It's now Fashion Week in New York City, a time when designers roll out new looks for the world's fashion elite. It's a celebration, in part, but also a serious time for fashionistas to congregate and assess the latest developments in their industry. Also, they get drunk on expensive alcohol every night.

In recent years, NBA All-Stars like Amar'e Stoudemire and LeBron James have popped up at Fashion Week events, inaugurating a new era of NBA style far divorced from Michael Jordan's Canadian tuxedos. For the most part, basketball players are becoming more fashionable.
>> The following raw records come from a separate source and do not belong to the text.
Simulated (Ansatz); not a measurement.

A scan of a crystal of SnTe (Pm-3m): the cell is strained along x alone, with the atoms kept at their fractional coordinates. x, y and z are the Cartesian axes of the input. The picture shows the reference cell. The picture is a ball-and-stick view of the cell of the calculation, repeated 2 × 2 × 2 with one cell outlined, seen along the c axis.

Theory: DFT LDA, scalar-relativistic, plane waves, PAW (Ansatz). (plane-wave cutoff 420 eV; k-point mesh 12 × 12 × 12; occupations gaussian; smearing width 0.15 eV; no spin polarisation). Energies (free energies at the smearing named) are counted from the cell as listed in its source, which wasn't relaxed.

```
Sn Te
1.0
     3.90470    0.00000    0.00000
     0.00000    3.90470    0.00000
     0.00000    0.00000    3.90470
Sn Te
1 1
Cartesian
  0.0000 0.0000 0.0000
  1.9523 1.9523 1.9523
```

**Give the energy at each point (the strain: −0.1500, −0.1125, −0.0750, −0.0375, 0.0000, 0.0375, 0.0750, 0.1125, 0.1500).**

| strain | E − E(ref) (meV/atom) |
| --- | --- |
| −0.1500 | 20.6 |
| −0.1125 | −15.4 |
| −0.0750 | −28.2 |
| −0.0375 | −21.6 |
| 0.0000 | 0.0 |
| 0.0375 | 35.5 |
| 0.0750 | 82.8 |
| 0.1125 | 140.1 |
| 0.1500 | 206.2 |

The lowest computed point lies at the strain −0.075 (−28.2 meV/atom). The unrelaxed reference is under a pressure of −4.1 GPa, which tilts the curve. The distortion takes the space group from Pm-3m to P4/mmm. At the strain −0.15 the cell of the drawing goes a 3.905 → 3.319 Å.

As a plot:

Of course, they had considerable help getting there from their stylists. Rachel Johnson, one of the most popular, received the profile treatment from Kirsten Fleming for the New York Post's Page Six Magazine:

"Absolutely without question, I put them in their place," says Johnson of her clients, who include NBA superstars LeBron James, Amar'e Stoudemire, Chris Bosh and Chris Paul. Last September, as New Yorkers were tripping over themselves to welcome Stoudemire when he signed a $100 million contract with the Knicks, Johnson was working on another acquisition: Stoudemire's ensemble for Fashion Week.

After all, he was to be the guest of Vogue editrix Anna Wintour at the Costume Institute gala at the Metropolitan Museum of Art. For his designer debut, Johnson dressed him in a dashing baby blue slim-fit Tom Ford suit.

She recalls the moment while sipping a flute of rosé at the bar of the Four Seasons in Midtown. "He did not want to wear this suit. It was a departure from anything he had worn before, but he was invited by Anna Wintour to sit front row at Fashion Week after only being [in New York] six weeks. He needed to make a splash!" Johnson says, extending her arms enthusiastically.

The 6-foot-10-inch transplant from Phoenix finally relented and wore the suit with a plaid shirt and tie. That ensemble, along with others that week, prompted a ringing endorsement from Wintour herself: "Amar'e looked wonderfully dapper," she told Wall Street Journal Magazine.

The entire profile is worth your time -- it's not too lengthy and delves into how and why Johnson understands athletes' off-court fashion needs so well.

The improvement of basketball fashion sense is undoubtedly a good one. While guys like Amar'e aren't exactly role models, they are public figures who set trends. With that high level of visibility, it's important that they look like adults, complete with clothes that fit in forward-thinking styles. Clothes tell the world what kind of person you are, and for a celebrity that means outfits can be as large a part of a personal brand as endorsements.

Now, if only Johnson could help out Stan Van Gundy. That guy belongs in the Fashion Police lockup.